Well, it’s that time of the year again.
No, I’m not talking about the holiday season.
I’m talking about the fact that it’s called the holiday season and not the Christmas season. That’s right, I’m talking about the war on Christmas!
Funny thing about the supposed war on Christmas. It’s been going on, or at least fears about it, for a lot longer than cable news or the internet might lead you to believe.
How long?
Well, as I was combing through an old newspaper I found amongst a collection of my late grandfather’s old books, I found an article urging the faithful to stand up and fight against the war on Christmas.
That paper dated from the 1930s.
So why the continued furor and outrage today?
I think it stems from at least two places. The first, is the need to sell ads on television and rack up hits on internet sites. Controversy sells. Literally. And when you can prey on people’s ignorance it becomes very, very easy to sell ads, I mean “the news.”
For example, I’ve always been rather entertained by the uproar over the term “Xmas.” As any good Christmas zealot will tell you, “Xmas” is a liberal attack on Christmas, an attempt to remove “Christ” from Christmas, so that the holiday will be more politically correct for the killjoy atheists out there.
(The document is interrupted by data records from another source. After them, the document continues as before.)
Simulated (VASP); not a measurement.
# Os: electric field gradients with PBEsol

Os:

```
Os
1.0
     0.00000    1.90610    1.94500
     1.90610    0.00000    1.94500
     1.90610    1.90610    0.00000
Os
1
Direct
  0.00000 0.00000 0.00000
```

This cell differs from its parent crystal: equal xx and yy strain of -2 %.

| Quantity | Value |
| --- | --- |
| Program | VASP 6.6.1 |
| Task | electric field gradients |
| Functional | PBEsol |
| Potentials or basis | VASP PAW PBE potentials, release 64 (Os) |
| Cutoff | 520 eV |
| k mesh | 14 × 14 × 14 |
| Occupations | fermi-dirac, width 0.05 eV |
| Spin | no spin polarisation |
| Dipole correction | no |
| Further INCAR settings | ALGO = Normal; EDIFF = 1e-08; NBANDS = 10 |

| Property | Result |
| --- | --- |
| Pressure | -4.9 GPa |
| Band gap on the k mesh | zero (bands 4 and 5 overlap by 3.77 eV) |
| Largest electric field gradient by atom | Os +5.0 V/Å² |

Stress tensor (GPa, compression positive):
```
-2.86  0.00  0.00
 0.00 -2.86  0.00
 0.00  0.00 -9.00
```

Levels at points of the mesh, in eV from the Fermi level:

Except, “Xmas” isn’t a liberal atheist attack on Christmas.
Not at all.
If anything, it’s a clever Christian spin on Christmas. You see, the “X” in “Xmas” represents the Greek letter “X” or “chi.” Along with the Greek letter “P” or “rho” these two letters are the first two letters of the word “christos” which, (surprise, surprise,) means “Christ” in Greek. Together the two letters combine to form one of the earliest symbols of the Christian faith, the chi rho.
So, Xmas isn’t an attack on Christmas at all.
If anything, it’s a clever way of “putting the Christ back into Christmas.”
But we tend to ignore such things, like we ignore the fact that we live in a country which affirms the freedom of religion, whereby all religious holidays have the right to be celebrated. So then, when they come together around the same time of the year, the phrase “holiday season” isn’t an attack.
It’s just a statement of reality.
That being said, I think there’s another reason, a deeper, unspoken and unacknowledged reason many of us get so upset about the “war on Christmas.” While I’m sure some of us are truly bothered by the vernacular issue, I think on a deeper level we’re upset because when the word “Christmas” is stripped away from all the banners at the store, it leaves bare the reality that it was not the stores that took Christ out of Christmas.
It was us.
We took Christ out of Christmas a long time ago when we turned a holy day where modest gifts were exchanged as a sort of sacramental reminder of God’s gift to humanity, and turned it, instead, into a consumeristic orgy of materialism, excess, and greed.
A war on Christmas terrifies us because it reveals us for who we really are.
Imperfect.
Broken.
Greedy people who save up (or go into debt) in order to heap more stuff on ourselves or others who don’t need it in hopes that they will in turn give us stuff in return. It’s not a holy-day.
It’s a competition in materialism, greed, and pride.
What we have created for ourselves is the very antithesis of the nativity moment we are supposed to be celebrating, when God gave himself as a gift to people who could never give a gift back in return.
The scene in the stable that first Christmas wasn’t a gift exchange. It was a moment in which God gave freely, out of a heart of sacrificial love so that the world could be made new.
Imagine for a second if we took this same approach to Christmas.
Imagine if the criteria for buying gifts at Christmas wasn’t whether or not something appeared on someone’s wish list, but whether or not the giving of the gift could, even in just a small way, change the life of someone in need.
Imagine if Christmas wasn’t a time for retailers to break new sales records, but a time in which charities, soup kitchens, food pantries, and homeless shelters had their yearly needs covered because the people of God gave freely, out of a heart of sacrificial love so that the world could be made new.
If there is a war on Christmas, it’s because we started it with our greed, materialism, and pride.
But we can also be the ones to end it.
If we can begin to reimagine Christmas as a season for changing lives, rather than a time to change out our old TV for a new one, then not only will Christ find his way back into Christmas, but the kingdom of God will be incarnated on earth, just as it was in a manger so long ago.